Before election, the poor were promised "free labor and free farms," but the war has already nearly postponed the action of the primeval curse uttered to the first pair of the human race, which doomed their posterity to perpetual labor. Having banished work, the only remaining duty of the political reformers is to teach society how to subsist without work. To be sure, we may all volunteer to go down South and aid in butchering our white brethren and freeing the negroes from wholesome restraint, sending them North to constitute a vicious pauper race; but the Northern warriors ought to be informed if [the] government is to take charge of their wives and children during their absence, and pension them all in case of the death or disability of their husbands and fathers. After the South has been subjugated, what is to be the political status of the citizen? Who is to pay the national debt?—who to restore the happy homes deprived of their props and defenders as well as of the comforts and necessities of life? Will the most thorough sectional war—triumph ever restore the fraternal Union, consecrated by the sufferings and struggles of our Revolution against a senseless tyranny?

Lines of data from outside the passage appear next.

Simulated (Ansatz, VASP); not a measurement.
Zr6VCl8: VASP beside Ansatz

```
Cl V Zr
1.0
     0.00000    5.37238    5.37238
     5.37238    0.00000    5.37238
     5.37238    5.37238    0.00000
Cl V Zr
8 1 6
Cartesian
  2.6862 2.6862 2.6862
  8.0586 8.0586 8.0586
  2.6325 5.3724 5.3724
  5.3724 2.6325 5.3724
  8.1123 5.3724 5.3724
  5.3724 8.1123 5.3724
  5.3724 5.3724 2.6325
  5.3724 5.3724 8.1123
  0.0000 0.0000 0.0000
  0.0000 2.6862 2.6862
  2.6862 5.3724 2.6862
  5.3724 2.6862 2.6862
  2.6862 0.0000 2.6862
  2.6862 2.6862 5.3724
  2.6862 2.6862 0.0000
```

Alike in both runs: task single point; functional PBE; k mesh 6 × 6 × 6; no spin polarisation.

We cannot wonder, therefore, that the miserable partizans who now seek to drown the legitimate demand of the people for peace in the pomp and circumstance of war, and by the most violent denunciation of every citizen as a traitor, whose voice is not uplifted in favor of that species of patriotism which begins in flag-raising and ends in abolitionism, disunion, red-republicanism and anarchy—we do not wonder that such persons begin already to fear the wholesome popular re-action which is taking place in the community. In their fright it is quite natural that they should do silly and weak things.—Having so fearfully blundered in pushing on the war, and stigmatizing as traitors all who have opposed it, they must keep up their consistency and their courage by disturbing public peace meetings and blackguarding the advocates of peace, whose arguments they cannot answer. In this they only display their own weakness and strengthen their opponents in the same ratio. Our friends can afford to tolerate and smile at such opposition, which furnishes ammunition for the peace batteries, and will make more converts than all of our own speeches. Truth is mighty and will prevail. War, under the most favorable circumstances, is an unnatural condition and a terrible scourge; but such a war as this, if long carried on, will produce scenes and results from which the very devils in hell must shrink back in abhorrence. How long will the people sustain it?

Let the peace party boldly push on active operations. While Lincoln presses his immense armies Southward to conquer, desolate and destroy, without authority of law or Constitution, let us strive to outnumber his armies and out flank his columns by such a popular and universal demand for a national breathing-spell, preparatory to a last effort for a popular settlement of the country's difficulties, as cannot fail to produce its effect. Sooner or later, these efforts must prevail, for in them are bound up the safety of our country,—the liberties and independence of the people,—all the good America has achieved, or may hope to obtain in the way of civilization, Republicanism and a liberal Christianity. If it is once fully ascertained by the people of the North, that a restoration of our former prosperity and great blessings are impossible through the means of civil war they will come up to the work of peace with an energy which will overcome all obstacles.

No time should be lost in pushing forward the glorious peace movement. The Union anti-war men in every Ward and Township in the State should speedily organize upon the basis of peace. Now is the time to act. Memorials to Congress should be everywhere circulated for signatures, and forwarded immediately to some Member who will present them to that body. We will gladly publish brief reports of the proceedings of peace meetings to the extent of our space.—Let the good work go on.